Harper's Bazaar, eBay, Levi's, and More Tackle Counterfeiting

diane von furstenberg anticounterfeiting summit
Photo: Kristen Somody Whalen
Valerie Salembier and Diane von Furstenberg at the anti-counterfeiting summit.

New York City just introduced an aggressive new anti-counterfeiting bill that holds serious consequences for anyone caught purchasing fake goods in NYC—a fine of $1,000 or even jail time. While public reactions to the new policy seem to range from annoyance to indifference, the response at Harper's Bazaar's 8th Annual Fakes Are Never in Fashion Anticounterfeiting Summit, held April 27, couldn't have been more supportive.

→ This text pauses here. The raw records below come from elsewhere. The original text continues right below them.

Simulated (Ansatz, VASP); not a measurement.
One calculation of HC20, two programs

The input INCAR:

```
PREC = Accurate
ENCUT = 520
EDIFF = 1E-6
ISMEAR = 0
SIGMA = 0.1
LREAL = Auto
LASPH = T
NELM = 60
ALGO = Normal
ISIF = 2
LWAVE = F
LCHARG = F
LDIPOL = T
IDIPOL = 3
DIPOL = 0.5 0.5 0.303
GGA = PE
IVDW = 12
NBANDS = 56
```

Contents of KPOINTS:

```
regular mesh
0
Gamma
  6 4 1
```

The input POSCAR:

“It's great for New York City,” said Harper's Bazaar's SVP/publisher Valerie Salembier, who organized the event. “If you head to Chinatown to get your $50 Vuitton handbag, and you're slapped with a $1,000 fine—you're not going to do it again.” She compared the new policy favorably to the strict counterfeit regulations France has long held in place.

“There, you can go to jail or be fined up to 360,000 euros,” she said. “Needless to say, there's not a huge counterfeiting problem in France.”

Frank Abagnale—the reformed ex-con turned counterfeit authority whose troubled life is well documented in the Oscar-nominated film Catch Me If You Can—served as the event's keynote speaker and encouraged the crackdown.

“Buying fake goods is the same as buying stolen goods,” he declared, an assertion that seemed to echo the sentiments of everyone else on the panel, including eBay's Alan Marks, Portero's Susan Engel, and Levi Strauss & Co.'s Thomas M. Onda.

Discussion focused on the ways in which online retailers combat online counterfeit crimes.

EBay—which boasts over 200 million active listings every day—relies on its Verified Rights Owners program to weed out fake goods.

“If a rights owner sees a counterfeit listing, we take it down—usually within four hours,” Marks explained. New algorithms instantly track “red flag” listings—such as those with ambiguous contact information and/or suspicious product origins (often Nigeria or China).

Portero, a luxury retailer specializing in Birkin handbags and other high-end goods, relies mainly on staff expertise. “Our handbag lady knows every nuance of every bag ever made; she even took courses on how to make fake handbags—she can't be fooled,” said Engel.

But bags aren't actually the biggest target for knockoffs. Shoes are—specifically, sneakers. “New York City had a huge crackdown on fake Nike production not long ago,” Salembier said.

Engel agreed, joking that her neighborhood cobbler now will install red “Louboutin-like” soles onto any women's shoe—even the most localized tiers of the fashion market are infiltrated by counterfeit culture.

As fake merchandise becomes more sophisticated, price points become less suspicious. Engel mentioned that a friend purchased a pair of Jimmy Choos online for a “reasonable but not unrealistic $300.” Upon delivery, it was clear they were fake. “She didn't do enough research.” Engel said.

She explained that any legitimate retailer will provide “thorough, unambiguous” contact information, as well as company history. “If they don't have a phone number listed—that's not a good sign.” 

The takeaway message from the event was that consumers must be vigilant and use common sense—and to think about where their money is going.

“We need a strong public service campaign,” Abagnale concluded. “Consumers need to know that contributing to counterfeit culture contributes to much darker things—like terrorism. People might not realize that lives are literally at stake here.”